On 06/09/2011 11:58 AM, Bruno Haible wrote:
Paolo,
[=e=] to match "e" as well as accented versions like é, è and ê).
That is the one feature that you get with glibc, and that you would
sacrifice when building --with-included-regex.
I agree. It's up to distros to choose, of course.
If you are on the point of sacrificing a glibc feature in many programs,
then IMO you should first talk with the glibc people to see what alternative
they can offer.
No, I'm not! It's not any different from now. Right now, some
distros/people use --with-included-regex and get broken semantics + no
equivalence classes; others use --without-included-regex and get another
kind of broken semantics.
With my proposal, distros/people that use --with-included-regex would
get understandable semantics + no equivalence classes; others will see
no change.
I don't plan to change the default between the two.

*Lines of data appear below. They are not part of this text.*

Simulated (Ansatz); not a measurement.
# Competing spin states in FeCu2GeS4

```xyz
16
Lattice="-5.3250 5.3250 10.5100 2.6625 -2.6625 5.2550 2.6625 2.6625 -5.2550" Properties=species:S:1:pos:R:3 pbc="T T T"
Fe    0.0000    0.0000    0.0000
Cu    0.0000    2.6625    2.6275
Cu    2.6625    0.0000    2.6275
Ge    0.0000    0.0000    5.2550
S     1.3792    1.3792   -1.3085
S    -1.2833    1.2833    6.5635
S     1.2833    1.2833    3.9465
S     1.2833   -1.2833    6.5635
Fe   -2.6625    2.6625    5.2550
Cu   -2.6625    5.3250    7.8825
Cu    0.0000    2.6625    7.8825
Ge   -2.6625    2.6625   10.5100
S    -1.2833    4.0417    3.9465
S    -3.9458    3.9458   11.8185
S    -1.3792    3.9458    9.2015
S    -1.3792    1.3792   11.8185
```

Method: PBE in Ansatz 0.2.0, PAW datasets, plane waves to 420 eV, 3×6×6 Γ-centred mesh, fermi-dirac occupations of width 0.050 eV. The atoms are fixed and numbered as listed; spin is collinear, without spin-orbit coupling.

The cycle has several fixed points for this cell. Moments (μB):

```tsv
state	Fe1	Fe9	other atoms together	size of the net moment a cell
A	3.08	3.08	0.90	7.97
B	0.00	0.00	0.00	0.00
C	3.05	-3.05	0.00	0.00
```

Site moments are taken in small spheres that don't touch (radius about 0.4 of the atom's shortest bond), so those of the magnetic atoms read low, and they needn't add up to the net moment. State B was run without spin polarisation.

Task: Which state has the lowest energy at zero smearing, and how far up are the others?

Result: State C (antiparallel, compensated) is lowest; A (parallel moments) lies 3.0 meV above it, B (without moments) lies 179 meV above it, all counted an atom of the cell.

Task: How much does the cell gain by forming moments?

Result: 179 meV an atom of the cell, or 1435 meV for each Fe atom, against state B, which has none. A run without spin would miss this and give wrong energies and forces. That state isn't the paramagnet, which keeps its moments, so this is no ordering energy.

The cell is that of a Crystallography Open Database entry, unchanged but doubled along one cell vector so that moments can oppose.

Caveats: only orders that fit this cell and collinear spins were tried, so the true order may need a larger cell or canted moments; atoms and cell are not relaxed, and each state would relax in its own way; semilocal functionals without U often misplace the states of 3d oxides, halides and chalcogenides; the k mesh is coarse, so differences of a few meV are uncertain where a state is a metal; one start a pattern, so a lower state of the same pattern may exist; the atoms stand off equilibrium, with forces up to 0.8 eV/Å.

It is probably futile to ask Ulrich Drepper to change how [a-z] is interpreted
by default.
I think it would be possible to discuss it civilly with Uli (not on
Bugzilla though). Unfortunately, more glibc development now seems to be
done by someone I shall not name who sports twice the arrogance and half
the knowledge/talent.
But what would gnulib need so as to implement our "desired"
behaviour? As far as I understand, you want to keep the interpretation of
[=e=] in the POSIX + glibc way, but change the interpretation of [a-z]?
That's a different story. If we could implement [=e=] in gnulib code
using glibc extensions, I would be all for that. But even right now,
using gnulib's regex means sacrificing [=e=]. So that's a separate topic.
The only possibility is that with this change more distros may be using
--with-included-regex. That's their choice, not ours.
Then, what do we need from glibc?
- Do we need a RE_RANGES_IGNORE_LOCALES flag, like Arnold proposed?
No, that would be really really bad to have, for the reasons I mentioned
in my original email.
- Do we need an API that allows us to access the collation elements?
(Or is strcoll and wcscoll sufficient?)
No, they're not, and I thought about designing such an API last year,
but in the end decided that locale behavior of regex are irremediably
broken. For example, when you have a collation element, you can match
it using ranges (e.g. [d-i] matches "ch" in Czech; "ch" collates after
"h"), and even apply negation (e.g. [^c-h] matches "ch" too). However
there is no way to anchor your match to the beginning of the collation
element. So "chci" matches both /[c-h]+ci/ and /[^c-h]+ci/. It is
beyond repair, and [=e=] is the only part that can be salvaged.
Paolo